Saturday, February 24, 2007

Google + Cyc

I was researching something on Google, and bemoaning the limitations of keyword search. 'If only Google understood my query', I thought to myself. Then I recalled Doug Lenat's Cyc program, under development now for decades (since 1984 in fact).

Cyc is an attempt to formally codify all the knowledge of the world in a knowledge-representation language (based on predicate calculus) and then to use automated theorem-proving techniques - machine inference - to bridge the gap between questions and answers. The application to Internet search is obvious.

'I know', I thought, 'I'll write a post about this'.

Prudently, I first checked on Cycorp's website to see what Doug and the guys had to say. And there I found this video (here) where Doug talks to Google staff about exactly this concept.

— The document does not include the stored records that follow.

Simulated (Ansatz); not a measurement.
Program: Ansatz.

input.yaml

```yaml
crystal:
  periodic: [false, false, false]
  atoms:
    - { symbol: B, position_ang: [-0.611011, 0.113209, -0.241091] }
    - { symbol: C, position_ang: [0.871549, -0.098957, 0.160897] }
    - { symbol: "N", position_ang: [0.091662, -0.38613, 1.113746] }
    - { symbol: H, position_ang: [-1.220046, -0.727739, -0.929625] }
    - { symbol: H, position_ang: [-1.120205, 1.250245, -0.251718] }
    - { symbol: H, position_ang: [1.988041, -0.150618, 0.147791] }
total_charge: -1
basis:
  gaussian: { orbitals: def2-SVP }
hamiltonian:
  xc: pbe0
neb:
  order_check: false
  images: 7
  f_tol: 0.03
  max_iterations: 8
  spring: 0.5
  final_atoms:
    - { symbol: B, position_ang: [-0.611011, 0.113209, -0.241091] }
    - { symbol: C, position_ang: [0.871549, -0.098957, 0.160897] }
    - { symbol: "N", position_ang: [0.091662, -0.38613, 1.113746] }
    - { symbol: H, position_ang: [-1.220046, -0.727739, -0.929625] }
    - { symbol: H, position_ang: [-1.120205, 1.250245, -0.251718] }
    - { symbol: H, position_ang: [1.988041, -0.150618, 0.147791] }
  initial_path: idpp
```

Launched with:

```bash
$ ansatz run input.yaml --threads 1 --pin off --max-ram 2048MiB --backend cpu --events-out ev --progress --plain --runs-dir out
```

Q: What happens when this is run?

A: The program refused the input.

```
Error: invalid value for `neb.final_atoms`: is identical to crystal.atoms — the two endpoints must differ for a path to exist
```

So rather than me making it up, listen to Doug. The video is great: interesting and amusing, but it does run for more than an hour. It's clear, by the way, that this is all about Cycorp making a pitch to Google. If I had been Google, I would have sent someone down to Cycorp just to check them out in detail. However, given the video date of May 2006 and that we haven't heard anything, I would guess that Cyc is is still not ready for generalist-use prime-time. Most of Doug's examples of clients were DoD applications, and commercialisation still seems a problem for them.

Over the years, I have wobbled in my assessment of Cyc. Initially I thought it was a grandiose folly - a superhuman attempt to encode all of knowledge by manual means in a project lasting decades. Well, it has been decades, and perhaps they are getting close to critical mass. Nothing else over the last 20 or 30 years has solved the problem of automating the practical use of real-world knowledge, so maybe Cyc is it. I just hope that, like power from fusion, it's not always 10 or 20 years away from being truly useful.